Procedure for Calling Stream-Oriented C Encode Functions

---

This section describes the step-by-step procedure for calling a stream-oriented C BER encode function. This method must be used if C code generation was done. This method can also be used as an alternative to using the control class interface if C++ code generation was done.

Before any encode function can be called; the user must first initialize an encoding context. This is a variable of type OSCTXT. This variable holds all of the working data used during the encoding of a message. The context variable is within the top-level calling function. It must be initialized before use. This can be accomplished by using the berStrmInitContext function:

        OSCTXT ctxt;			 
 

 
        if (berStrmInitContext (&ctxt) != 0) {
 
           /* initialization failed, could be a license problem */
 
           printf ("context initialization failed (check license)\n");
 
           return -1;
 
        }
 

 

The next step is to create a stream object within the context. This object is an abstraction of the output device to which the data is to be encoded and is initialized by calling one of the following functions:

• rtxStreamFileOpen
• rtxStreamFileAttach
• rtxStreamSocketAttach
• rtxStreamMemoryCreate
• rtxStreamMemoryAttach

The flags parameter of these functions should be set to the OSRTSTRMF_OUTPUT constant value to indicate an output stream is being created (see the C/C++ Common Run-Time Library Reference Manual for a full description of these functions).

It is also possible to use a simplified form of these function calls to create a writer interface to a file, memory, or socket stream:

• rtxStreamFileCreateWriter
• rtxStreamMemoryCreateWriter
• rtxStreamSocketCreateWriter

After initializing the context and populating a variable of the structure to be encoded, an encode function can be called to encode the message to the stream. The stream must then be closed by calling the rtxStreamClose function.
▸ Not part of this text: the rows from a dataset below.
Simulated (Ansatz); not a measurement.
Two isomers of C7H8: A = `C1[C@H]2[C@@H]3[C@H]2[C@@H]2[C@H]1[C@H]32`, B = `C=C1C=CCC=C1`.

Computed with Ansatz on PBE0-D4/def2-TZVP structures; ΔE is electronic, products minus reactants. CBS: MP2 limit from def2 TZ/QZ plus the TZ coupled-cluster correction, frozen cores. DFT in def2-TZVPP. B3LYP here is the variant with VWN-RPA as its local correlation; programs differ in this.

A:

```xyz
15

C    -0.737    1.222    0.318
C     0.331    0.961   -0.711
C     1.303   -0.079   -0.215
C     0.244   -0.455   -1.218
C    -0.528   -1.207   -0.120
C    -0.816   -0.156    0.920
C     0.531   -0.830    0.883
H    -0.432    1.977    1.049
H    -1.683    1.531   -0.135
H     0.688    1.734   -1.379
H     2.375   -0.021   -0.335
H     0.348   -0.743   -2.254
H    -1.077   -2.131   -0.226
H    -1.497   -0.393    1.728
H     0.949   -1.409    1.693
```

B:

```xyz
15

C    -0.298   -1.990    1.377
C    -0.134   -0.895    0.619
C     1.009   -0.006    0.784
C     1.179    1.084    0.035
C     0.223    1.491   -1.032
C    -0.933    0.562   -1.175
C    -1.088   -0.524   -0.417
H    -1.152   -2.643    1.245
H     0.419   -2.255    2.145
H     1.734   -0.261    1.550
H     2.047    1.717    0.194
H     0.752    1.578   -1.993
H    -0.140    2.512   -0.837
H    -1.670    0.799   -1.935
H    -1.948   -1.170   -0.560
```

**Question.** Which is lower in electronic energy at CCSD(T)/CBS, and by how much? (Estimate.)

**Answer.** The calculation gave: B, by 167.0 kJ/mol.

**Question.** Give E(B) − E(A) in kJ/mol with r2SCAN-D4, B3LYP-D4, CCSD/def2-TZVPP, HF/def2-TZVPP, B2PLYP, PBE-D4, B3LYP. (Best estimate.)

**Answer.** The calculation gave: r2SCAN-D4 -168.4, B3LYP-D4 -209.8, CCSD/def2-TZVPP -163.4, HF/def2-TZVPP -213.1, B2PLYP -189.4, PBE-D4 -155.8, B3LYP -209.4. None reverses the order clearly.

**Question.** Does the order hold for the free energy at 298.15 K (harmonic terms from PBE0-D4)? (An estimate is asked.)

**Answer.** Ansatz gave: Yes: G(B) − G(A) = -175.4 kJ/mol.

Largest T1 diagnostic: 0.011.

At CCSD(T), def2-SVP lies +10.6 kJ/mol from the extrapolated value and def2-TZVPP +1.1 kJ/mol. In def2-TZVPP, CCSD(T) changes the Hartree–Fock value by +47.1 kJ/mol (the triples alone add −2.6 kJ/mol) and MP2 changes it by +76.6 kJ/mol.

A program fragment that could be used to encode an employee record is as follows:

    #include employee.h         /* include file generated by ASN1C */
 

 
    int main ()
 
    {
 
        int       stat;
 
        OSCTXT    ctxt;
 
        Employee  employee;	/* typedef generated by ASN1C */
 
        const char* filename = "message.dat";
 

 
        /* Step 1: Initialize the context and stream */
 

 
        if (berStrmInitContext (&ctxt) != 0) {
 
           /* initialization failed, could be a license problem */
 
           printf ("context initialization failed (check license)\n");
 
           return -1;
 
        }
 

 
        /* Step 2: create a file stream object within the context */
 

 
        stat = rtxStreamFileCreateWriter (&ctxt, filename);
 
        if (stat != 0) {
 
           rtxErrPrint (&ctxt);
 
           return stat;
 
        }
 

 
        /* Step 3: Populate the structure to be encoded */
 

 
        employee.name = "SMITH";
 
        ...
 

 
        /* Step 4: Call the generated encode function */
 

 
        stat = asn1BSE_Employee (&ctxt, &employee, ASN1EXPL);
 

 
        /* Step 5: Check the return status and close the stream	 */
 

 
        if (stat != 0) {
 

 
          ...error processing...
 

 
        }
 

 
        rtxStreamClose (&ctxt);
 
    }
 

In general, stream-oriented encoding is slower than memory buffer based encoding. However, in the case of stream-oriented encoding, it is not necessary to implement code to write or send the encoded data to an output device. The stream-oriented functions also use less memory because there is no need for a large destination memory buffer. For this reason, the final performance of the stream-oriented functions may be the same or better than buffer-oriented functions.